Missouri University of Science and Technology (S&T) has pioneered a graduate school program that emphasizes data science, cyber-physical, and cybersecurity research – particularly on the front of cloud computing – to a degree that has earned it Federal recognition.

That acknowledgement came from the National Security Agency (NSA) and Department of Homeland Security (DHS), which gave Missouri S&T the National Centers of Academic Excellence in Research (CAE-R) designation and reaccredited the school for its advancement in cyber research this week.

NSA and DHS’s CAE-R program aims to increase understanding of cyber-defense technology and information assurance to help create the best policies and practices and develop secure cyber environments. Missouri S&T’s work–particularly in cyber-physical research, which helps develop high-tech critical infrastructure systems–has contributed to the program’s goal.

Since many agencies within the government have started taking the steps to move onto cloud servers and multi-cloud platforms, NSA and DHS’s distinction to the university indicates that the Federal government seeks cyber and cloud research initiatives in the academic arena, Missouri S&T Interim Chair and Professor of Computer Science Dr. Bruce McMillin said.

“The NSA-DHS certification is really a stamp that says we have significant activities in cybersecurity research and in our particular case, cyber-physical, critical infrastructure type of research,” McMillin said. “The government agencies are looking to us as a provider to develop cybersecurity for them.”

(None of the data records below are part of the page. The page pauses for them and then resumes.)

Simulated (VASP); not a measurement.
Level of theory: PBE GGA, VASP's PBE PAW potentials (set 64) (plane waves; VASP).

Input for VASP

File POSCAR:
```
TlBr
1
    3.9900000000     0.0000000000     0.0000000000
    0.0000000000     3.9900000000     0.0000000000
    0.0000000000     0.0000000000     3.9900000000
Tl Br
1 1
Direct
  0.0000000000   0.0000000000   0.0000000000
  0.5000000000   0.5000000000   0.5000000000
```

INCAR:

Missouri S&T Computer Science Professor Sanjay Madria has driven many of the university’s recent cloud computing initiatives, McMillin said, particularly in his latest work developing user protection in accessing cloud data and in military sensor cloud computing.

The university has worked on several fronts to push cloud computing forward in the past too. The National Science Foundation previously awarded a 2015-2018 $360,000 cloud computing grant for undergraduate research and training, for instance, and it also awarded $126,533 to the school for working on risk assessment techniques for evaluating cloud security from 2013-2017.